AKMild returns a little sooner than he did last time! As usual, the setter will be delighted to receive feedback from you, the solvers. I do ask that you remember that for most setters this is a new experience, so please only offer constructive criticism.

Welcome back to AKMild.  This was a gentle crossword – it took me less time than Rufus this morning – but no less enjoyable for it.  There was a good variety of clues and some nice touches such as the reversal of even number letters and the linking of the clues in 3 and 4 down.


7 A beige urn turns purple (9)
AUBERGINE – An anagram (turns) of A BEIGE URN.

8 Regularly tell couple to run away together (5)
ELOPE – The even letters (regularly) in TELL COUPLE.

10 The odds Scotsman got on player (8)
THESPIAN – The “the” from the clue followed by the abbreviation for starting price (odds) and an archetypal Scottish male name.

11 Start to contest East End Barnet’s seats (6)
CHAIRS – The first letter (start to) of contest followed by the word for which Barnet is Cockney rhyming slang (East End) maintaining the plural from the ‘s.
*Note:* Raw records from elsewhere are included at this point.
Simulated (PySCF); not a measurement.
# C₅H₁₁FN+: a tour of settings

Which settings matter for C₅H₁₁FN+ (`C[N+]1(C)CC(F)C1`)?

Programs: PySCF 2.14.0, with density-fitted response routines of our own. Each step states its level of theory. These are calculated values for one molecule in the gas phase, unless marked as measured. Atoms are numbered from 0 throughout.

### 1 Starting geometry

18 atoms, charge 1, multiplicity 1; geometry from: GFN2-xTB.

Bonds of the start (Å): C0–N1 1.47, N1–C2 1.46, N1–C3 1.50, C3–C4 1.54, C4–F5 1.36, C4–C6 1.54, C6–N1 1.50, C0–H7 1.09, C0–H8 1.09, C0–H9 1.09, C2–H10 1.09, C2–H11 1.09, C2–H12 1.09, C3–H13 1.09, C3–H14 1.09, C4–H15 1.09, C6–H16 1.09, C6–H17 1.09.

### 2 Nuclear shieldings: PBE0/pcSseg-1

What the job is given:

12 Is back in motoring organisation, being continent! (4)
ASIA – Reverse (back) the IS from the clue and put it inside the two letter abbreviation for a motoring association.

13 Pariahs caught, maybe, and threw stones at first (8)
OUTCASTS – What you would be in cricket if caught (maybe indicating that there are other ways of becoming this) followed by a word meaning threw and the first letter of stones.

15 Men, in the middle of selection, concealed small flowers (7)
ORCHIDS -The abbreviation for other ranks (men) followed by the middle letter of selection, a word meaning concealed and the abbreviation for small.  The “in” in the clue is misleading as it suggests containment that is not present in the solution.

17 Yellow or amber toucan I frightened (7)
CAUTION – An anagram (frightened) of TOUCAN I.

20 Man or woman who might marry one of Dibley’s precursors (3,5)
THE VICAR – The first two words in the name of the TV series ending Dibley.  As a general rule, unless it forms part of a proper name, you should not include the definite or indefinite article as an answer to a clue.

22 Engage in exercise, perhaps, and use performance enhancing drug (4)
DOPE – A two letter word meaning engage in or perform followed by another word for exercise.  I think that the perhaps could have been omitted from this clue.

25 Use key to give someone a haircut? (6)
UNLOCK – Split 2-4, this would indicate removing the hair from someone.

26 Bring in new sign for sketches (8)
DRAWINGS – A four letter word meaning bring in followed by an anagram (new) of SIGNS.

27 Allude to either way (5)
REFER – A palindromic word (either way) that means to allude to.

28 A way to get rich, though labour doesn’t start after industrial action (6,3)
STRIKE OIL – A six letter word meaning industrial action followed by a four letter word meaning labour with the first letter removed (doesn’t start).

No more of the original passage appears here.